Ogline’s approach to a young adult-biography hybrid is nothing short of totally brilliant. Ogline explores nearly every facet of Ben Franklin from 'Humorist and Hoaxster' to 'Founder and Framer' all of which read as seamlessly as a fiction narrative. Each page of Ben Franklin For Beginners is adorned with a delightful cast of caricatures, sketches and cartoons of our founding geek. Each illustration succeeds at keeping the reader highly engaged without losing sight of what’s important: learning something. 

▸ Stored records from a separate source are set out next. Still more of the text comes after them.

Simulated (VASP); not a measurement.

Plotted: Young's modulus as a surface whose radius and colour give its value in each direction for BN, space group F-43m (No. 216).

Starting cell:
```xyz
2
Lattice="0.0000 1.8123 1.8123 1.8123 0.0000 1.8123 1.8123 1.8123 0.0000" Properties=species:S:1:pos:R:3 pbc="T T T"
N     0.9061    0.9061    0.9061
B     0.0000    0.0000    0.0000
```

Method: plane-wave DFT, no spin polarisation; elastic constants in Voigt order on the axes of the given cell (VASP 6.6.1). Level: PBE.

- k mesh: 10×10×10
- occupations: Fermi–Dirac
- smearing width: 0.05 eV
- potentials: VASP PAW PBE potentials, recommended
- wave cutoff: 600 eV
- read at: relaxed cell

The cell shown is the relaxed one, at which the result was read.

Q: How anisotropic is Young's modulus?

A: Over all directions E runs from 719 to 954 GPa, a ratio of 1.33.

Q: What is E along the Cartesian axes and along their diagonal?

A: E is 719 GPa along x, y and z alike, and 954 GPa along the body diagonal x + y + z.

— Colleen T. Reese, Geekadelphia

​

Tim Ogline has rendered a portrait of Philadelphia's First Citizen with witty illustrations and accessible prose, drawing Benjamin Franklin into a person we can get to know ever better and showing us a fresh look at a man of many great talents and even greater accomplishments. Philadelphia is justifiably proud of our favorite son and Ogline has provided a view of our favorite founder (exposing some things we thought we knew, and new insights that shed even more light) in a manner that appeals to young people as well as readers of all ages. 


— Sam Katz, Philadelphia: The Great Experiment, Executive Producer at History Making Productions

​

In this highly readable offering, Ogline emphasizes that Franklin was an ingenious generalist. Organized in chapters that highlight Franklin’s career as a printer, writer, humorist, inventor, statesman, and founder of a nation, the wide and varied world of Franklin is open to see. Ogline’s illustrations enhance the text with caricaturelike depictions of Franklin flying the kite for the electricity experiment, playing the glass armonica, and perpetrating the hoax on Titan Leeds. Another graphic novel–like sequence shows Franklin’s famous bout with gout. Each chapter begins with a sketch of a public sculpture of Franklin that gives the reader a perfect image of Franklin as a wildly inventive person who was interested in just about everything. Pair this with Russell Freedman’s book Becoming Ben Franklin (2013). Grades 6-9.